Skip to content
Unverified — AI-generated content. Help verify this page

System Design Anti-Patterns

Anti-patterns are common solutions that appear correct but actually create more problems than they solve. In system design, these mistakes compound — a chatty service design that works for 100 requests per second collapses at 10,000. This page documents the nine most destructive anti-patterns, explains why teams fall into them, and provides concrete alternatives.

Anti-Pattern 1: The Distributed Monolith

What it looks like: You split your monolith into microservices, but they are all deployed together, share a database, and cannot be released independently.

Why teams fall into it: They read about microservices, split their code into separate repos and deployments, but do not change the data architecture or communication patterns. The result has all the complexity of microservices (network calls, distributed debugging, deployment orchestration) with none of the benefits (independent deployment, independent scaling, technology freedom).

How to detect it:

  • Deploying Service A requires deploying Service B at the same time
  • A change to the orders table schema requires changes in three services
  • Teams cannot release without coordinating with other teams
  • Integration tests require all services running together

What to do instead:

Each service owns its data, communicates via events or well-defined APIs, and can be deployed independently. See Database Per Service for how to achieve this.

Anti-Pattern 2: Premature Microservices

What it looks like: A team of 3-5 engineers building a new product starts with 10+ microservices from day one.

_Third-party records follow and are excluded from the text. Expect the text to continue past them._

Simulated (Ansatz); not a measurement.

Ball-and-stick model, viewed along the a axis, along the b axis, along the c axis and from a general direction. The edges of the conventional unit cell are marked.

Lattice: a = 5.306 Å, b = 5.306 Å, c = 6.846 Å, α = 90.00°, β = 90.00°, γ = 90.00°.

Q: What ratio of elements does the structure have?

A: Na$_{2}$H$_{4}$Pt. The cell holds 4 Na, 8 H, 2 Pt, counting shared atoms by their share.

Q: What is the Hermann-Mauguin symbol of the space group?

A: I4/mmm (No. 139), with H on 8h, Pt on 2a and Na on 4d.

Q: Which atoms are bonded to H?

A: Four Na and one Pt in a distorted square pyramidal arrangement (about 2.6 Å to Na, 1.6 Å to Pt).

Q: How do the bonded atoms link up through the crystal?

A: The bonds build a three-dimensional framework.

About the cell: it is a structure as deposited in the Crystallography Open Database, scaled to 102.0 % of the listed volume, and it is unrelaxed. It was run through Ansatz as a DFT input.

MonolithPremature Microservices
1 deployment pipeline10+ deployment pipelines
Simple function callsNetwork calls with retries, timeouts, serialization
Single debuggerDistributed tracing across 10 services
1 database migration10 migration scripts
Ship a feature in 1 dayShip a feature touching 4 services in 1 week

Why teams fall into it: "Netflix uses microservices, so we should too." Netflix has thousands of engineers. You have five. Microservices are an organizational scaling pattern, not a technical best practice.

How to detect it:

  • More services than engineers
  • Simple features require changes in multiple repositories
  • Most engineering time is spent on infrastructure, not product
  • The team discusses service boundaries more than customer problems

What to do instead: Start with a well-structured monolith. Use clear module boundaries internally. Extract services only when a specific module needs independent scaling, independent deployment, or a different technology choice.

typescript
// Well-structured monolith with clear module boundaries
// Can be extracted to services later when the pain is real

// src/modules/orders/order.service.ts
export class OrderService {
  constructor(
    private orderRepo: OrderRepository,
    private inventoryModule: InventoryModule, // Module interface, not HTTP call
    private paymentModule: PaymentModule,
  ) {}

  async createOrder(dto: CreateOrderDTO): Promise<Order> {
    // All in-process — no network calls
    const reserved = await this.inventoryModule.reserve(dto.productId, dto.quantity);
    const payment = await this.paymentModule.charge(dto.userId, dto.total);
    return this.orderRepo.create({ ...dto, reservationId: reserved.id, paymentId: payment.id });
  }
}

// When you need to extract: change InventoryModule from in-process to HTTP client
// The service boundary was already defined

Anti-Pattern 3: Shared Database Across Services

What it looks like: Multiple services read from and write to the same database tables.

This is fully covered in Database Per Service. The short version: shared databases create schema coupling, performance coupling, technology lock-in, and ownership ambiguity. Every benefit of microservices is negated when services share a database.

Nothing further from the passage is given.